Figure 1, a Leroy Somer Alternator rated at 20 kVA (16 kW), popularly used by Caterpillar and other major AC Generator producers, next to the Polar model 8220 “DC” alternator, rated at 16 to 22 kW (depending on RPM).
It is easy to argue numbers but diﬀicult to make sense of all of it. This is particularly true if the presenter is arguing “apples with oranges”.
The purpose of this paper is to analytically examine the diﬀerences in Polars’ technology versus Caterpillar Cummins and Generac technologies.
For those with some mechanical and electrical backgrounds, common sense will prove the point. The Caterpillar and Cummins White Papers argue in favor of AC generators, but the examples they used in the comparison with DC generator technologies left Polars’ technology out of the picture.
There are many types of AC and DC alternators; the Caterpillar and Cummins White Papers implied that all DC generators use the same technology and have the same eﬀiciencies. This is not the case.
Decades ago, Polar coined the term DC alternator for a brush-less permanent magnet alternator with low voltage and high frequency output (400 to 800 Hz) optimized for conversion into DC current. Polars’ optimization did not require switch mode power supply as illustrated by Caterpillar and Cummins. The high frequency AC current passes through a simple diode bridge circuit then connects to and charges the battery directly, requiring no other electronics.
In Telecom, the term rectifier refers to a battery charger/power supply. In other engineering fields, a rectifier refers to a diode bridge. This is where some confusion arises, the Polar DC generator uses a simple diode bridge and few other DC generator systems use a switch mode circuit to regulate voltage and current.

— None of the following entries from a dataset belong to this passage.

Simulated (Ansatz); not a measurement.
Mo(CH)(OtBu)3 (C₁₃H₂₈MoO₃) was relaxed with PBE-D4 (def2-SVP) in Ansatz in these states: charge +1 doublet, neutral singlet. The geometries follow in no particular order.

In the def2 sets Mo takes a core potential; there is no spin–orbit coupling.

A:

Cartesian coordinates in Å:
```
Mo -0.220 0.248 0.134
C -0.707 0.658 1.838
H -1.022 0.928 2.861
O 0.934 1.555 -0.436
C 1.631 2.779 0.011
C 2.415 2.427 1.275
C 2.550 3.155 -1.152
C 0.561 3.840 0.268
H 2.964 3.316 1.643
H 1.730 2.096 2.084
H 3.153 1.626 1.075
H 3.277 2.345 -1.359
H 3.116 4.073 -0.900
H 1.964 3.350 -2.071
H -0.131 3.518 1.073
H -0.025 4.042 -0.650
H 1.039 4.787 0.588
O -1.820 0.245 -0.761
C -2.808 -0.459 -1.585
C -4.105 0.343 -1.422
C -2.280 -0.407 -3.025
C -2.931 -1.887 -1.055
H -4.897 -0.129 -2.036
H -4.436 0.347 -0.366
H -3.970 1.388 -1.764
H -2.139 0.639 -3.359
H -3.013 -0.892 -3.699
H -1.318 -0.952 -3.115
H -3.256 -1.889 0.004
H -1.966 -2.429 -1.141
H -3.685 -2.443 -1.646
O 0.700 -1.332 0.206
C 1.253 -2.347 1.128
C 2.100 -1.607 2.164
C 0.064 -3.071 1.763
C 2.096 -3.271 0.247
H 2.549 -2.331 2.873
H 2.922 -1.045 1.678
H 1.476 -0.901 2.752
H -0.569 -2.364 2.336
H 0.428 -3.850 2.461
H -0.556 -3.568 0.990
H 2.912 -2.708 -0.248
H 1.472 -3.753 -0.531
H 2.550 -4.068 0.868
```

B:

The best fuel eﬀiciency data is from field trials, not laboratory testing. Typically, laboratory testing fails at simulating real world use of generators. There are too many variables to account for in simulating the real world and at the same time laboratory engineers tend to simplify testing parameters. Also it is unreasonable to compare two manufacturers’ equipment performance by using product data sheets. For an accurate comparison, both tests should use the same test technicians, fuels, weather conditions, loads, test equipment, and operate in actual field conditions.
For eﬀicient electric motors and alternators, most engineers target their design eﬀiciencies between 90% to 96%. Designers of electromagnetic machinery and power supplies very rarely include the parasitic losses into their performance.